US Cyber Command Operations During the 2022 Midterm Elections

The head of both US Cyber Command and the NSA, Gen. Paul Nakasone, broadly discussed that first organization’s offensive cyber operations during the runup to the 2022 midterm elections. He didn’t name names, of course:

We did conduct operations persistently to make sure that our foreign adversaries couldn’t utilize infrastructure to impact us,” said Nakasone. “We understood how foreign adversaries utilize infrastructure throughout the world. We had that mapped pretty well. And we wanted to make sure that we took it down at key times.”

Nakasone noted that Cybercom’s national mission force, aided by NSA, followed a “campaign plan” to deprive the hackers of their tools and networks. “Rest assured,” he said. “We were doing operations well before the midterms began, and we were doing operations likely on the day of the midterms.” And they continued until the elections were certified, he said.

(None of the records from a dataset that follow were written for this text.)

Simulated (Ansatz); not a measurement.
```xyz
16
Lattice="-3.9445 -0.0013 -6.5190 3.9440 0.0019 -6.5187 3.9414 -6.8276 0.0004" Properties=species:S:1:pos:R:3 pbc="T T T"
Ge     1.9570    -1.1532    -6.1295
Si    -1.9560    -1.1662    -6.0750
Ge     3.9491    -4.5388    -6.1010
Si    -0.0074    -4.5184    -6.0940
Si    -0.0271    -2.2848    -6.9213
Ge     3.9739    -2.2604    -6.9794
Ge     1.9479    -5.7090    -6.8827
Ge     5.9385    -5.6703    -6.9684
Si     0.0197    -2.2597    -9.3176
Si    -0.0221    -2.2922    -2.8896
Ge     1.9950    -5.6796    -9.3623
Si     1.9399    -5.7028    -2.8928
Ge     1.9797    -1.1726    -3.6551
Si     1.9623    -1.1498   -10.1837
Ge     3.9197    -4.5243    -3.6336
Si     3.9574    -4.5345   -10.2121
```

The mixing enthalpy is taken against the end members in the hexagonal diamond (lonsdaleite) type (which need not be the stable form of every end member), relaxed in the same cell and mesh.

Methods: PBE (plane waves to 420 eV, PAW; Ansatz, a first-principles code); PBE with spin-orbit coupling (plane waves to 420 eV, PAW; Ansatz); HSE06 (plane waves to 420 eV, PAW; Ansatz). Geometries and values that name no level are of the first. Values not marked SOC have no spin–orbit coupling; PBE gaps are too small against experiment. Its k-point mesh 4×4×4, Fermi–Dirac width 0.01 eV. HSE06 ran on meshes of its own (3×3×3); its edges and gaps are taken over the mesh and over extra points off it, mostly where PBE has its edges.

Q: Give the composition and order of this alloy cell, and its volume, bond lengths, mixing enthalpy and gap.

We know Cybercom did similar things in 2018 and 2020, and presumably will again in two years.

Posted on January 25, 2023 at 7:00 AM5 Comments

Comments

Winter January 25, 2023 7:15 AM

He didn’t name names, of course:

This reminds me of the Y2K “problem”. Then, and now, many people did not believe Y2K was a thing. And when nothing happened, they all claimed “See, nothing happened, this was all a hoax for doing $EVIL”. However, I have seen in person that people had to work hard to avoid it’s problems.

Now, with elections, it is the same, except now smooth running elections are seen as evidence for $THEM subverting (stealing) the elections.

No amount of work done to secure the elections will ever convince those who do not want to be convinced.

However, not naming names prevents the rest of the public from learning who it is that is threatening us.

Clive Robinson January 25, 2023 8:35 AM

@ Winter, ALL,

Re : Proving a negative effect fron positive action conundrum.

“And when nothing happened, they all claimed “See, nothing happened, this was all a hoax for doing $EVIL”.”

It’s sometimes called,

“The Defence spending paradox”

In that you never know when you have spent “to much” where as “to little” tends to become both obvious and very costly as you get attacked. Something some at the far East of Europe are finding out, and other Eastern edged EU nations are currently re-evaluating.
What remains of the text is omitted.